Police Misconduct – Religion and Politics

For a person who has never intentionally (certainly not willingly) danced a step in my life, it’s amazing how much “fancy footwork” I have to employ when writing—most particularly about Religion and Politics.

Things that sensible, rational people, would assume to normally be expected of other sane and reasonable human beings are often called into question if those of us with a generally Conservative viewpoint don’t come right out and say them.

And if we mis-step and forget, even if we make it clear that what was not said, was what was intended, many never seem to see that and continue to treat us as though we intended something we never had in mind when we said what we did.

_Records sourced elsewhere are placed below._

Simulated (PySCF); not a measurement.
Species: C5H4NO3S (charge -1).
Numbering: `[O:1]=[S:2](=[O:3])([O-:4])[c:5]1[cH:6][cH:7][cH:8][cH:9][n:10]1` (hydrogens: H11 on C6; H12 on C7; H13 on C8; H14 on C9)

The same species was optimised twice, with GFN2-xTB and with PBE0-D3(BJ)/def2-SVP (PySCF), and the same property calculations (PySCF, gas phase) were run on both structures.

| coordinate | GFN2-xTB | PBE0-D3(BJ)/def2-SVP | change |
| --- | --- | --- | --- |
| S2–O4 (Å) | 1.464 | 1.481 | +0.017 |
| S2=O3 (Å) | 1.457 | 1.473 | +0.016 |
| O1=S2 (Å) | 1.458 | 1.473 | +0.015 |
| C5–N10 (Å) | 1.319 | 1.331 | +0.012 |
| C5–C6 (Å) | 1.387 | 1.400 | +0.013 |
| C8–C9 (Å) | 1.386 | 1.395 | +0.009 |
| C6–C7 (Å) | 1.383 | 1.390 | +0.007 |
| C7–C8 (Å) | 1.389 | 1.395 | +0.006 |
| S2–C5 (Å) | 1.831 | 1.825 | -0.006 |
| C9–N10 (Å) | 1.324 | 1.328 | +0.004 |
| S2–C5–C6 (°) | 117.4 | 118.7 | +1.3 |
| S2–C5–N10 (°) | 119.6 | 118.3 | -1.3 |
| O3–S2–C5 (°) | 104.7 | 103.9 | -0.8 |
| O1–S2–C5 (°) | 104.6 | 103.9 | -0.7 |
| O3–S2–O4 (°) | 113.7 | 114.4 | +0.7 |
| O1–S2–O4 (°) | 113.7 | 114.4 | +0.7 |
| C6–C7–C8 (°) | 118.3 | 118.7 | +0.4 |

I say this because I’m about to do it again.

I want everyone to understand that, there are “bad” law enforcement officers. I want people to know that police “do things wrong” every day. I want folks to know I realize that accidents happen, too. I want folks to know that people make “judgement calls” each an every day, and that law enforcement is no exception to this “unwritten rule.”

In fact, officers of the law in various capacities must often make snap decisions (that may—let the reader understand—result in the death of innocents if the wrong one is made) often on a daily basis.

People enforcing the law are not perfect, they will make mistakes; some number of them will maliciously do wrong (though the number that does so is exceptionally small—at least, if we choose to believe the statistics).

There’s no doubt that “police Internal Affairs offices,” exist for cause. Unfortunately, more often than not, that “cause” is to placate folks who are just certain officers have “done wrong” without coming anywhere close to knowing the facts.

I can’t speak authoritatively for the entire country, but I know in Central Arkansas, if a law enforcement officer has a “run-in” with someone that is in any way violent, it’s assumed that he or she will be suspended from duty, until a full investigation has occurred.

I’m not trying to argue the merit of such actions, or call them incorrect. My point is simply to make it plain that, officers are looked at (often using microscopic scrutiny) often almost every time there is a violent event in which they are remotely involved.

I would be more than a little surprised to hear that this was not common throughout the United States—indeed, much of the World.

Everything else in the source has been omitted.